In the last few weeks there were hectares of gleeful sledging of Bob Brown, after he came out against a proposed wind farm of 163 turbines on Robbins Island, off the coast of north west Tasmania. But he was absolutely right to. And the intervention was far more significant than his critics could understand.
The privately-owned island’s proximity to the north west coast creates a wind corridor ideal for turbines. But it’s also rich in bird life for the same reason, and such a concentration of turbines would flay several species towards extinction, while also dominating a narrow corner of landscape and horizon.
Robbins Island owner John Hammond said the proposed site of the $1.6 billion project was the “perfect” place for wind farms. Well, he would, wouldn’t he?.

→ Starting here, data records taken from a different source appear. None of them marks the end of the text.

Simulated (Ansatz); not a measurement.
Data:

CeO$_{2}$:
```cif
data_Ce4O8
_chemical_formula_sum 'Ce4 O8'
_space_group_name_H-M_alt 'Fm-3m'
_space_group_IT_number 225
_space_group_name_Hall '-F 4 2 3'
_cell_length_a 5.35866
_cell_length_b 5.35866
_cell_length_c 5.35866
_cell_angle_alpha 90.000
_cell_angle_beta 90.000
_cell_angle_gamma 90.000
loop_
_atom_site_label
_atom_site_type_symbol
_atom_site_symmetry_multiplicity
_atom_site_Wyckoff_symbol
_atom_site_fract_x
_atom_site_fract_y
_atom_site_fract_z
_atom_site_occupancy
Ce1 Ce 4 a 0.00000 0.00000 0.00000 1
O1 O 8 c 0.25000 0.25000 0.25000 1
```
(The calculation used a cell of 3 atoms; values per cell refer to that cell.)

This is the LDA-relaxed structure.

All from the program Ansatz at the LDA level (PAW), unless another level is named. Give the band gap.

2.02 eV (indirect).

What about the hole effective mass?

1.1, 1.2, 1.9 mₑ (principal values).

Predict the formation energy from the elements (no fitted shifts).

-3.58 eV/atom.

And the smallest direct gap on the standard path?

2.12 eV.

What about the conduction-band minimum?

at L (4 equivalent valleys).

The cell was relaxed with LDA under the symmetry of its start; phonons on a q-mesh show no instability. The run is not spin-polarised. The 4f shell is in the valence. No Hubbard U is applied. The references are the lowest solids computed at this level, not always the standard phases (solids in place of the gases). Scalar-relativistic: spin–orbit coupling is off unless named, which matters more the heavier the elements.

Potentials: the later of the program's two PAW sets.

Brown’s opposition — the most high-profile of many voices against the proposal, including local sustainable economy campaigner Craig Garland, who made a Senate tilt this year — was wilfully misread as a backtracking from windpower. It’s the reverse. Mega wind and solar projects are now such a central part of the capitalist energy economy that assessment of individual projects is now a necessary green activity.
As both Brown and Richard Denniss pointed out, the Franklin Dam campaign of the late ’70s was against a hydro project in a state whose close to 100% hydro-generated power system had been trumpeted for decades as a proto-green wonder of the world. But the Franklin scheme was an unnecessary dam, a product of the state’s Hydro-Electric Commission flexing its muscles.
Starting to run this sort of politics is full of contradictions, but it can be resolved. Take bird strike rates for example. For years the coal lobbies have been using this against wind farms; their sudden interest in conservation is touching. Touching, and spurious. The overall figure for wind farm-caused bird deaths pales in comparison to the two biggest causes: buildings and cats, both of which cause bird deaths in the billions. But that doesn’t mean that particular habitats can’t be a factor in deciding against a particular project.
The issue of landscape and surroundings is equally complex. For years the fossil lobby, responsible for vast belching coal stations, would point to a clump of four elegantly-shaped turbines, white against a blue sky, and decry “the eyesore”. Once again, desperate hypocrisy: this was the enthusiasm for “deep green” untouched landscapes, pseudo-wilderness vistas.
Tony Abbott’s rendering of wind turbines is the perfect and predictable paradoxical reaction to the sight of clean, low-impact human progress: their “satanic” aspect is that they’re annihilating the necessary performance of domination that fossil extraction involves, and which creates the world in which Abbott’s political life has meaning.
But it’s the very spread of the industry which means that we can start to question where it’s sited. Ideally, we don’t want turbine vistas dominating whole vistas — aside from desert or sea areas, where I think large arrays have a beauty of their own — and an area like Robbins Island, where sea, land and coast intermingle with great beauty would be heavily compromised by more than 150 turbines, however arrayed.
That question is also expressive of the wider issue, as such power becomes catnip for investors. What is the power for? The Robbins Island scheme is Tasmanian “development” par excellence: reliant on public expenditure (new power-transfer cabling to the mainland), likely to make a motza for a very few people, with the local populace offered the crumbs of a short-term surge of construction jobs. It’s part of a much larger trashing of the Tasmanian north west, which includes wholesale logging of the Tarkine. Local jobs boosters say a backward, peripheral state and region like north west Tasmania has to take what it can get.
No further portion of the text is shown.